Every month, I consider amputating cable from my bottom line once and for all. But what’s holding me back is that I think I might actually miss it.

In general, I’ve had it with paying for 1,000 channels, only one-percent of which I ever bother with. I’m tired of having to pay $11 per month for my DVR. I’m fed up with having to periodically reboot my cable box to revive life back into the thing, and I’m certainly over the ridiculous nickel-and-diming on Franchise Fees, FCC Regulatory Fees, Federal Universal Service Funds and Public Access Fees. I’m also done with being charged monthly for my remote control, too.

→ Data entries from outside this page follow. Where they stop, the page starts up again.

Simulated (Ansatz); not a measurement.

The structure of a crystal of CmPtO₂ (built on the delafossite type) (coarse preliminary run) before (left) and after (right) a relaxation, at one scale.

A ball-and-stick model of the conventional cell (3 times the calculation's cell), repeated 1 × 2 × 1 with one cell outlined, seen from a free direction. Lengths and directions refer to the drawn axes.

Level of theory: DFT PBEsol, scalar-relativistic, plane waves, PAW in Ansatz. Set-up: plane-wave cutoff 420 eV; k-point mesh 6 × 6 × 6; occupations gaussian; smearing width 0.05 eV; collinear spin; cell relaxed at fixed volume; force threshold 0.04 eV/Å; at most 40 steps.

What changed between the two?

And now, with Hulu, high-def streams from the networks and YouTube, the upcoming Boxee Box, plus delicious rumors of an all-you-can eat monthly TV subscription to iTunes, my dream of cutting the cord and paying only for an Internet connection has never been as close to within reach as it is now.

There’s no question that it’s possible for a TV hound like myself to live happily without cable. Nearly every program I consume is readily available online. And if I could find an antenna big enough to penetrate the canyons of New York City, I could even score free over-the-air HD for live sports and news. Yet, as the paint dries on the giant “Death to Cable!” banner I plan to unfurl out my window later this afternoon, I’m starting to have doubts.

For one, TV-on-demand flips the very nature of the television-viewing experience on its head. It goes from being a passive endeavor to an active one. Yes, I can probably find any show I’m looking for online and be streaming it within seconds. But, what if I’m not actually looking for anything in particular? As life-changing as Hulu is, it can’t be channel surfed. I can’t veg out on my couch and flip around on Hulu or iTunes just to catch whatever just happens to be on.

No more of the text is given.